Posted on November 22, 2010 at 3:28 PM

DALLAS - There's a school in Dallas where 27 different languages are spoken and the students learn about the different cultures in various ways, including a special dance program.

Eighth graders at Dealey International Academy, part of the Dallas Independent School District, tediously apply elaborate makeup before hitting the stage during a practice of the ancient art of kabuki.

The performances help the students learn about "the respect that the Japanese use in their culture," said Tricia Hilgart, a 13-year-old participant in the program.

"We're not just learning about one style of theatre in Japan, we're learning about Japan altogether," she said.

Kabuki is one of the traditional arts of Japan and is considered a national treasure and highly stylized classical dance-drama. The girls practice after school one day per week. 

During a recent practice, Kristin Raveneau narrated while softly tapping two cylindrical bars together. 

"I'm just an outline to all the movement on stage," she said. "I'm our music for everything."  .

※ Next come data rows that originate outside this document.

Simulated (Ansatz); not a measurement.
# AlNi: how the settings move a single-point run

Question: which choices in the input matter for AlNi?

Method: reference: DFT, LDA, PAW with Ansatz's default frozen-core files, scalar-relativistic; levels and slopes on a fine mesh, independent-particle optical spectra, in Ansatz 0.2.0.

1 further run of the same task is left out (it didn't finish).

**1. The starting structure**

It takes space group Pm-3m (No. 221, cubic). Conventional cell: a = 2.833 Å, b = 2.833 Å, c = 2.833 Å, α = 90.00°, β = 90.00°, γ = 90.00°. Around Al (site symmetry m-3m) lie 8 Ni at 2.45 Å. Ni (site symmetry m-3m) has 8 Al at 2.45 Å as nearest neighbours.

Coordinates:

Theatre arts teacher Liz Garrett, the program's advisor, said she hopes the students understand the growth that can take place when they immerse themselves in the arts of another culture.

"It's one of the things that makes me want to get out of bed in the morning because they are just incredible to work with," she said of her students. "First of all, they are wonderful kids, but their passion and excitement just ignites my imagination off we go."

The girls have performed kabuki outside of school, including at the Crowe Museum in Dallas.